COMMENTARY Getting caught when you least wanted to -- whatever it is you're doing -- is never pleasant. And that is exactly what is happening in the smartphone industry.
Google (GOOG) is bypassing privacy settings on Apple's (AAPL) Safari browser, the Wall Street Journal reported on Friday. If that wasn't enough, the Federal Communications Commission says that third-party smartphone application developers must provide better parental disclosures about the data they collect on children.
It's no surprise that wireless vendors of all stripes are doing things that trip privacy alarms. What makes the problem particularly thorny is that they can skirt these barriers in ways that don't arouse obvious consumer privacy concerns.
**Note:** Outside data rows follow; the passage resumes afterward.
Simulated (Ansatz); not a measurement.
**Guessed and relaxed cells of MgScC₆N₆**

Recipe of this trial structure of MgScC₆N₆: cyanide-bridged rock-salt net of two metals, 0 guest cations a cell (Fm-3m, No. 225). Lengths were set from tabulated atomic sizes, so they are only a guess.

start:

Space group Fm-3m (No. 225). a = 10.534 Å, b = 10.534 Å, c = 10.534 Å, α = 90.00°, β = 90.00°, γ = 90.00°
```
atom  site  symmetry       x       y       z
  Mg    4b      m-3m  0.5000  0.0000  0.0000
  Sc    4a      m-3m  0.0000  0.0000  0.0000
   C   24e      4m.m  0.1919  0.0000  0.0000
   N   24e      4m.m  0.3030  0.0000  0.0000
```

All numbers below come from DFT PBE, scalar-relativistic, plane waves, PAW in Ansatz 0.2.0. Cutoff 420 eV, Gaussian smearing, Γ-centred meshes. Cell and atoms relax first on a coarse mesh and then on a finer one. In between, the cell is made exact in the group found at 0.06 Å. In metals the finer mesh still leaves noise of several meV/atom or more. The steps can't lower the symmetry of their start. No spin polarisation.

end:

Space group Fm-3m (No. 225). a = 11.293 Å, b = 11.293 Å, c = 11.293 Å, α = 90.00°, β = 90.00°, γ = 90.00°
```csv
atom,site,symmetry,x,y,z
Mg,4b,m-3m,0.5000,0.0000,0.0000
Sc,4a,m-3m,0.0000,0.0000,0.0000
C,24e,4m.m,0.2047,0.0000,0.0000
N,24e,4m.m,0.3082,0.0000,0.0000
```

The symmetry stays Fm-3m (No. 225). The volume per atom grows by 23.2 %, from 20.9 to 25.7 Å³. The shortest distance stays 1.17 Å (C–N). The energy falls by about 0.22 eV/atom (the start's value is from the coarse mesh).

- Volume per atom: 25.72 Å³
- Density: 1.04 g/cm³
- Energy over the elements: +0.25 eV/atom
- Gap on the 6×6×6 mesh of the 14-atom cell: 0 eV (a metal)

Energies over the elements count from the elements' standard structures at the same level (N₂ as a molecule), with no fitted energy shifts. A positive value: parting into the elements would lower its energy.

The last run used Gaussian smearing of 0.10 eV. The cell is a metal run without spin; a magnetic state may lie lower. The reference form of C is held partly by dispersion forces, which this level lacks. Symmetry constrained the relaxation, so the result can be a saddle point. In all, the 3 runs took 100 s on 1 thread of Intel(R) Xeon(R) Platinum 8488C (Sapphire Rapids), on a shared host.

Take Google. According to the WSJ, the company wanted to support its so-called +1 website feature that would allow people to show approval or interest, much the way that Facebook has integrated "like" buttons onto the websites of partners:
But Google faced a problem: Safari blocks most tracking by default. So Google couldn't use the most common technique -- installation of a small file known as a "cookie" -- to check if Safari users were logged in to Google.
To get around Safari's default blocking, Google exploited a loophole in the browser's privacy settings. While Safari does block most tracking, it makes an exception for websites with which a person interacts in some way--for instance, by filling out a form. So Google added coding to some of its ads that made Safari think that a person was submitting an invisible form to Google. Safari would then let Google install a cookie on the phone or computer.
What Google may have failed to consider is how this would appear to consumers, just as was the case with for keywords or .
Given that ad networks have engaged similar practices, it's tough to extend the same theory to all. Some networks likely knew they were collecting personal data, which has has great value to them.
However, many unintentional privacy breaches could have been conceived by businesses as something far different. For example, do numerous app developers really try to pry into people's privacy? What could most of them do with the data, even if they snagged it? Few would have the infrastructure and wherewithal to make profitable use of the data.
A mistake, or something unsavory?
More likely is that they thought they were doing something else, much like Web developer Anant Garg, who conceived of the same tactic that Google and the ad networks used. He wanted a "consistent experience" for users of a chat system.
That would probably extend to app data-collection of children's info. Apps might be collecting contact data for social-network integration and usage data to better understand what people want from the app. Many small companies have a poor grasp of regulatory compliance, even with something like the Children's Online Privacy Protection Rule, or COPPA. A mobile app is an online service requiring the same parental disclosures and permissions as a major website.
The problem is that what starts as one thing can turn into another, like the science fiction story in which the government keeps control over time-machine technology that lets someone view the past. Only controlled projects looking at periods hundreds of years in the past get access.
A researcher makes plans for a time machine available to anyone to free the technology. Only after it is too late and the information is disseminated does an official find out and inform the person that the government suppressed time viewing because it would become the biggest privacy invasion ever known. After all, when does the past begin? A moment ago. Now everyone's secrets will be laid open.
In other words, sometimes the greatest danger is not from deliberate nefariousness, but from the law of unintended consequences.